While Groundhog Day might receive more press, the Church calendar marks this day as the feast of the Presentation of the Lord.  As described in Luke 2: 22-24, following Jewish law, Mary and Joseph brought their first-born son to the Temple to consecrate him to God and offer sacrifice.  They were also complying with Jewish purity laws that required Mary to bring an offering 40 days after the birth in order to be “made clean” again.  Leviticus 12:1-8 details these rules.

Though purity laws are strange to us and the notion that a natural process like birth or menstruation causes a woman to be unclean might even be offensive, this feast does provide a moment to reflect on childbirth as a sacred event in a woman’s life.  We just have to dig a little deeper to find that meaning.  Purity laws regulated processes that brought the human and divine into contact.  The presence of blood, such as at birth, created this dangerous intermingling.  For the Israelites, blood was life, therefore very closely connected to God.  The sacredness of blood is why the slaughter of animals is so closely related in Jewish life.

In Giving Birth:  Reclaiming Biblical Metaphor for Pastoral Practice, Margaret Hammer discusses how the need to restore the postpartum woman to wholeness after birth can be viewed along the same lines as the requirements for priests and warriors during biblical times.  “The priest mediating between God and the people, the warrior offering his life in a holy war, and the woman birthing a child are all specially engaged in God’s work in the world; therefore their wholeness is vital.”

In reality, Hammer says, the purity laws recognize the impact of birth on women and demonstrate awe and reverence for the process itself.  On a practical level, the necessity of the woman remaining apart for the purification period after birth provided her with time to rest and recover before resuming responsibilities, as well as bond with her child.  It is unfortunate that over time the sense of a woman being “unclean” took on very negative connotations.
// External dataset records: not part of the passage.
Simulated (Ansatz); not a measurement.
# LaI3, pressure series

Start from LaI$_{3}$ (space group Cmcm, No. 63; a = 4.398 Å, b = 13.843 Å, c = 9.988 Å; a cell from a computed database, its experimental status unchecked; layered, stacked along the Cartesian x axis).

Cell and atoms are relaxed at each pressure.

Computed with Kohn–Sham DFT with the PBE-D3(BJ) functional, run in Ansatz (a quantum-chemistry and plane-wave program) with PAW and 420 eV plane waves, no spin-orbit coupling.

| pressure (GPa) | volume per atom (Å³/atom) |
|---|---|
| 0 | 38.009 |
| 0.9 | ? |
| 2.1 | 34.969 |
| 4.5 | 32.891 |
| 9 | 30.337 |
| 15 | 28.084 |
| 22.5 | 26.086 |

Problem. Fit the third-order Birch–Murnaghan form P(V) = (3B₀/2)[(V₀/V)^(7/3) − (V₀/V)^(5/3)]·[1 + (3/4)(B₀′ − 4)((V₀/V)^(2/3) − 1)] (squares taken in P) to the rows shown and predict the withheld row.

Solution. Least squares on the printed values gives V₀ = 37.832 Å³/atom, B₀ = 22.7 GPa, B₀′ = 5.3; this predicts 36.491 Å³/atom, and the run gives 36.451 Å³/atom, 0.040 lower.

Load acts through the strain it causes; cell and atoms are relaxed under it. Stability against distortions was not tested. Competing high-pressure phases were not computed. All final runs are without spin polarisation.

Interestingly, the Catholic Church has a rite of blessing for women after childbirth called “Churching of Women.”  It was common from the Middle Ages into the 20th century and includes prayers over the woman by the priest at the entrance to the church, often 40 days after the birth.  Probably derived from the Jewish tradition, for many centuries it contained a “purification” tone.  I was surprised to learn that a revised rite called Blessing after Childbirth was included after Vatican II.  It focuses on thanksgiving and prayer for help and protection, though I have never seen it used.  (In a sad bit of irony, despite the Church’s pro-life stance the rite is only available for married women!)

Research by a British scholar named Natalie Knödel concludes that historically the Churching of Women rite really was a women’s event, that they requested it and used it as an occasion to celebrate their return to the routine of life, with food and drink and socializing.  This sounds like something worth reclaiming for the 21st century!   I can imagine groups of warrior-priest mamas of all ages restoring wholeness to the Church through rituals they create to mark the milestone of birthing with prayer, story, song and feasting.